Science, Civil Society, and the Nobel Peace Prize
Today Al Gore and the Intergovernmental Panel on Climate Change (IPCC) were awarded the Nobel Peace Prize. You can read the Nobel Committee’s presentation speech here, Al Gore’s Nobel Lecture here, and the IPCC’s Nobel Lecture here.
A few quick thoughts on the award. First, scientists have become increasingly common recipients of the Nobel Peace Prize. A few scientists, such as the 1949 prize to Lord Orr and the 1970 prize to Norman Borlaug, have been honored for innovative technology that reduces poverty and promotes agriculture efforts in developing countries. At least one scientist, Andrei Sakharov, was honored in 1975 primarily for his role as a political dissident and human rights advocate in the Soviet Union.

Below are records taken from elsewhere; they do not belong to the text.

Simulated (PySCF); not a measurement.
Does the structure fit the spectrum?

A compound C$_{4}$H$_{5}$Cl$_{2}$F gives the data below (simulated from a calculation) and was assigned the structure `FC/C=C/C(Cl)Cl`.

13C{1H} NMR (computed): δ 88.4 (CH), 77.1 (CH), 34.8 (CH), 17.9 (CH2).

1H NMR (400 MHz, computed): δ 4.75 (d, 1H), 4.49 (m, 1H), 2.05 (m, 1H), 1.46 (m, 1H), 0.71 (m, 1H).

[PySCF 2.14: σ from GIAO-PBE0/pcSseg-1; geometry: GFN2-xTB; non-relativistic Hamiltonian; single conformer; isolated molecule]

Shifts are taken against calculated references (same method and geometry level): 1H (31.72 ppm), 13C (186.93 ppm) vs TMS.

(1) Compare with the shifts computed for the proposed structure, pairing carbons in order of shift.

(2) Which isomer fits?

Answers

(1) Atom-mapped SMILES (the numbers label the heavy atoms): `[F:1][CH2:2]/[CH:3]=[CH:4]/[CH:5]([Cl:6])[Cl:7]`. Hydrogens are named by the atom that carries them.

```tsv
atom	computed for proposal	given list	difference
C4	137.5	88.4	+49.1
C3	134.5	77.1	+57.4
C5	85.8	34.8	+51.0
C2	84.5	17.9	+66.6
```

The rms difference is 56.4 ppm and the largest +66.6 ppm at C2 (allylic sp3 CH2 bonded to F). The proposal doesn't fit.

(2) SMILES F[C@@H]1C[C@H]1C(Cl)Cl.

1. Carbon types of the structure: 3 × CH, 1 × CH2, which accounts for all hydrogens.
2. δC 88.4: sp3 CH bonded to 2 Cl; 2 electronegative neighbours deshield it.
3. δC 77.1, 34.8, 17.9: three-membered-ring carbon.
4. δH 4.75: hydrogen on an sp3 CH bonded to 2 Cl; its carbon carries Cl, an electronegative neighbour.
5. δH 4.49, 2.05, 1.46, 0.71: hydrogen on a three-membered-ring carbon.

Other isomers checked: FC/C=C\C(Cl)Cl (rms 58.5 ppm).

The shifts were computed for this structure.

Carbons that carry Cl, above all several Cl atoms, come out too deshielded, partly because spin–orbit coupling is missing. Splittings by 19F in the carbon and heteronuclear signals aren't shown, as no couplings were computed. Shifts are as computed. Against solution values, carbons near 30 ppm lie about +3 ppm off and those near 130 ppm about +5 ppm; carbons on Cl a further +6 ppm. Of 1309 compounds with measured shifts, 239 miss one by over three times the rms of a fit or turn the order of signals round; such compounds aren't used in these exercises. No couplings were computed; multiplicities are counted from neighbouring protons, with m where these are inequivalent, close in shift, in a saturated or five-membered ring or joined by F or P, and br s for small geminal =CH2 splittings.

But beginning in 1962 with the award to Linus Pauling, the Nobel Committee advanced a new strategy for promoting international norms. The strategy recognized the general public’s inability to fully grasp the danger of certain threats, such as nuclear fallout or global warming. The typical laureate could do little to credibly explain the nature of that risk. But by honoring world-renown scientists, the Nobel Committee could ratify a scientific voice of indisputable authority to highlight to the world the precise nature of the risk. Pauling thus constituted a new breed of laureate: the scientist as a prophet of doom. By enlisting this epistemic community of technical experts, the Nobel Committee hoped to sway public opinion regarding the perils that lay before them. It is an approach the Nobel Committee would adopt again in 1985 with the award to the IPPNW, and in 1995 with the award to Joseph Rotblat and the Pugwash Conference.
It is precisely this same type of laureate that was honored today with the Nobel Peace Prize to the IPCC. The focus of the IPCC’s Nobel Lecture was technical and scientific, warning of the imminent danger that global warming poses to human life and security. It recognized that in honoring the IPCC, the Nobel Committee has acknowledged “the power and promise of collective scientific endeavour, which, as demonstrated by the IPCC, can reach across national boundaries and political differences in the pursuit of objectives defining the larger good of human society.”
The award to Al Gore is consistent with an even longer tradition of honoring those active in civil society to promote the emergence of new international norms. Some of the earliest laureates, such as Frédéric Passy and Betha von Suttner, were populist pacifists instrumental in the international peace movement who called for the abolition of war and the creation of arbitration treaties and a permanent international judiciary. Their first goal failed miserably but the second was a huge success.
More recently this trend was evident in 1977 with the award to Amnesty International for promoting human rights, especially prisoners of conscience. Then again in 1997 with a new emphasis on civil society as treaty makers with the Nobel Peace Prize to Jody Williams and the International Campaign to Ban Landmines. And the 2004 prize to Wangari Maathai highlighted her efforts to use civil society and the “Green Belt” movement to combat deforestation and promote sustainable development in Africa.
As the Nobel Committee put it in honoring Jody Williams, “public opinion must be formed and directed by the active involvement of individual members of society in society’s manifold organizations or associations. These are the fundamental institutional elements of what we have learned to know as a civil society. The problem at the international level is that no global civil society has existed…. But in the extensive cooperation we have been registering between the multitude of nongovernmental organizations, the many national governments, and the international political system, … we may be seeing the outline of what may turn into a global civil society.”
I think it is quite clear that Al Gore’s Nobel Peace Prize follows in that tradition. As the Nobel Committee put it, “Al Gore is … the single individual who has done most to prepare the ground for the political action that is needed to counteract climate change.” In his Lecture he stressed the need for a new treaty to combat global warming, if possible by 2010. That treaty should establish “a universal global cap on emissions and use the market in emissions trading to efficiently allocate resources to the most effective opportunities for speedy reductions.”
If one can accept that global warming is connected to human security, as the Nobel Committee discussed at length today, then the award to scientists and leaders of civil society addressing that problem is not surprising. Indeed, it is consistent with a long tradition of the Nobel Committee using the prize to promote the emergence of new international norms.
If the success of past Nobel Peace laureates is any indicator, one can anticipate that this latest emerging norm will become accepted by states and internalized at the domestic level.